Christian DeHaemer is pushing an ad recently that focuses on a Tesla alternative, and his latest free email touted the appeal of buying it after this latest market shakeup. So what’s the story?
The ad is for his Bubble and Bust Report, which sounds like an entry-level monthly stock picking newsletter ($49/year, compared to his Crisis and Opportunity letter at $1,599/yr), and the big bait is that report about his “Tesla Killer: Best EV Company to Own Now” … so let’s sift through the clues, feed ’em to the Mighty, Mighty Thinkolator, and see what comes out the other end.

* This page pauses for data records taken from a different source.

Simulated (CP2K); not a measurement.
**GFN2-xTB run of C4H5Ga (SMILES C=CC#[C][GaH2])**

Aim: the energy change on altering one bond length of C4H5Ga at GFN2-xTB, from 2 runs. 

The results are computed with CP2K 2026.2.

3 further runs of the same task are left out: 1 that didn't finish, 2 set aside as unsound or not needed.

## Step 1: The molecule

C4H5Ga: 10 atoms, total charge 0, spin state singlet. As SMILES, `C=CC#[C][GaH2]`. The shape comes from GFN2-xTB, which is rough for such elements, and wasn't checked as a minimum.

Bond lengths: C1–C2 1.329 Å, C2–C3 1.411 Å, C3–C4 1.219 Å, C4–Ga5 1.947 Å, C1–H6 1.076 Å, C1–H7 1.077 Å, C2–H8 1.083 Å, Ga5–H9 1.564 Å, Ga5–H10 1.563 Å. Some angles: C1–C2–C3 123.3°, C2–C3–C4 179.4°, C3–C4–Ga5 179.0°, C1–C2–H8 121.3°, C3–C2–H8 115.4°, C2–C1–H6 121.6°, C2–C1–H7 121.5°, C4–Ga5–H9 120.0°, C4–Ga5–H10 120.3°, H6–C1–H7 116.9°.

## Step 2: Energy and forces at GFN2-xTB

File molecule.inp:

His basic argument is that his favorite electric vehicle (EV) company is profitable, while Tesla is a money-sucking capital-heavy Elon Musk ego project (my paraphrasing, not his words). Here’s what he notes in the introductory email:
“I want my EV company to make money and concentrate on producing and selling vehicles. There is one that perhaps you’ve never heard of. It is an expert battery maker and has produced more phone batteries than anyone in the world. It has also sold more electric vehicles than anyone, including more than 51,215 in December alone.
“And due to a new five-year plan in China, it is expected to grow 10 times by 2025.
If that’s not enough to entice you, then you should know that you can buy this company at a 13% discount.”
OK then… so what other clues do we get? After a rundown of some of the background stats that you’re probably already familiar with, the various long-range plans and regulatory goals of different countries that are pushing us toward rapid adoption of electric vehicles over the next 10-25 years (UK and France plan to ban gas vehicle sales by 2040, China wants 70% of cars to be hybrids or electrics by 2025, etc.), he gets into the specifics of the company he’s teasing…
“Around 20 years ago, a peasant farmer had nothing more than a dream. He knew that he could make something revolutionary, something that could literally change the world. In a beaten down farmhouse, he worked on inventing a new battery…
“Little did he know that this single invention would transform him from a small-town peasant in China into a verifiable billionaire….
“In 1995…. He started what would become the world’s BIGGEST mobile phone battery-maker. He made the lightest, most powerful battery on the planet….
“This man’s innovation in lithium-ion batteries is what now enables those devices to last for days on a single charge….
“… our inventor has gone from building the world’s most successful battery company to forming what will be the world’s most successful car company…”
So that’s probably enough clues for quite a few of you… and we’re also told about the record of profitability his company has shown over the past several years (in contrast to Tesla’s continuous loss-making reports).
And in case you need just a wee bit more in the way of clues, we get the biggie…
“Warren Buffett, the Oracle of Omaha — one of the greatest investors of all time — is even a major investor in this company!
“And he NEVER buys outside the U.S. But for this company, he did.”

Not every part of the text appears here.